4.5.1 - ganglia sink

Toplevel gangliaSink

ganglia sink

The ganglia sink uses the gmetric tool of the Ganglia Monitoring System to submit the metrics

Configuration structure

{
  "<name>": {
    "type": "ganglia",
    "gmetric_path" : "/path/to/gmetric",
    "add_ganglia_group" : true,
    "process_messages" : {
      "see" : "docs of message processor for valid fields"
    },
    "meta_as_tags" : []
  }
}
  • type: makes the sink an ganglia sink
  • gmetric_path: Path to gmetric executable (optional). If not given, the sink searches in $PATH for gmetric.
  • add_ganglia_group: Add --group=X based on meta information to the gmetric call. Some old versions of gmetric do not support the --group option.
  • process_messages: Process messages with given rules before progressing or dropping, see here (optional)
  • meta_as_tags: print all meta information as tags in the output (deprecated, optional)

4.5.2 - http sink

Toplevel httpSink

http sink

The http sink uses POST requests to a HTTP server to submit the metrics in the InfluxDB line-protocol format. It uses JSON web tokens for authentification. The sink creates batches of metrics before sending, to reduce the HTTP traffic.

Configuration structure

{
  "<name>": {
    "type": "http",
    "url" : "https://my-monitoring.example.com:1234/api/write",
    "jwt" : "blabla.blabla.blabla",
    "username": "myUser",
    "password": "myPW",
    "timeout": "5s",
    "idle_connection_timeout" : "5s",
    "flush_delay": "2s",
    "batch_size": 1000,
    "precision": "s",
    "process_messages" : {
      "see" : "docs of message processor for valid fields"
    },
    "meta_as_tags" : []
  }
}
  • type: makes the sink an http sink
  • url: The full URL of the endpoint
  • jwt: JSON web tokens for authentication (Using the Bearer scheme)
  • username: username for basic authentication
  • password: password for basic authentication
  • timeout: General timeout for the HTTP client (default ‘5s’)
  • max_retries: Maximum number of retries to connect to the http server
  • idle_connection_timeout: Timeout for idle connections (default ‘120s’). Should be larger than the measurement interval to keep the connection open
  • flush_delay: Batch all writes arriving in during this duration (default ‘1s’, batching can be disabled by setting it to 0)
  • batch_size: Maximal batch size. If batch_size is reached before the end of flush_delay, the metrics are sent without further delay
  • precision: Precision of the timestamp. Valid values are ’s’, ‘ms’, ‘us’ and ’ns’. (default is ’s’)
  • process_messages: Process messages with given rules before progressing or dropping, see here (optional)
  • meta_as_tags: print all meta information as tags in the output (deprecated, optional)

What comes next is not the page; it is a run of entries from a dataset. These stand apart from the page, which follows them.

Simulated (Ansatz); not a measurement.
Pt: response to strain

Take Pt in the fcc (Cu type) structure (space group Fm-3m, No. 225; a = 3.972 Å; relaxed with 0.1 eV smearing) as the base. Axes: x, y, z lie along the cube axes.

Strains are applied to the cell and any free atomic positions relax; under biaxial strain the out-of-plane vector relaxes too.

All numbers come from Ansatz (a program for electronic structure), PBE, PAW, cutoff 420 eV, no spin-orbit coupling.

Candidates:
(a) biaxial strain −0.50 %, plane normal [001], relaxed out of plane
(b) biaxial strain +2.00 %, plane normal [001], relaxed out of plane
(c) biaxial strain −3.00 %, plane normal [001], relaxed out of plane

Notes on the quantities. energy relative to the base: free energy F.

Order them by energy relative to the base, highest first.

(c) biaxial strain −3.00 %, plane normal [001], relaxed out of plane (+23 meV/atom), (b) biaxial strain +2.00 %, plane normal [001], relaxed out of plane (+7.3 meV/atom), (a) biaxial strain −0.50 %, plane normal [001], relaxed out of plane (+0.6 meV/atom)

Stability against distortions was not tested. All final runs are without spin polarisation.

Using http sink for communication with cc-metric-store

The cc-metric-store only accepts metrics with a timestamp precision in seconds, so it is required to use "precision": "s".

4.5.3 - influxasync sink

Toplevel influxAsyncSink

influxasync sink

The influxasync sink uses the official InfluxDB golang client to write the metrics to an InfluxDB database in a non-blocking fashion. It provides only support for V2 write endpoints (InfluxDB 1.8.0 or later).

Configuration structure

{
  "<name>": {
    "type": "influxasync",
    "database" : "mymetrics",
    "host": "dbhost.example.com",
    "port": "4222",
    "user": "exampleuser",
    "password" : "examplepw",
    "organization": "myorg",
    "ssl": true,
    "batch_size": 200,
    "retry_interval" : "1s",
    "retry_exponential_base" : 2,
    "precision": "s",
    "max_retries": 20,
    "max_retry_time" : "168h",
    "process_messages" : {
      "see" : "docs of message processor for valid fields"
    },
    "meta_as_tags" : []
  }
}
  • type: makes the sink an influxdb sink
  • database: All metrics are written to this bucket
  • host: Hostname of the InfluxDB database server
  • port: Portnumber (as string) of the InfluxDB database server
  • user: Username for basic authentification
  • password: Password for basic authentification
  • organization: Organization in the InfluxDB
  • ssl: Use SSL connection
  • batch_size: batch up metrics internally, default 100
  • retry_interval: Base retry interval for failed write requests, default 1s
  • retry_exponential_base: The retry interval is exponentially increased with this base, default 2
  • max_retries: Maximal number of retry attempts
  • max_retry_time: Maximal time to retry failed writes, default 168h (one week)
  • precision: Precision of the timestamp. Valid values are ’s’, ‘ms’, ‘us’ and ’ns’. (default is ’s’)
  • process_messages: Process messages with given rules before progressing or dropping, see here (optional)
  • meta_as_tags: print all meta information as tags in the output (deprecated, optional)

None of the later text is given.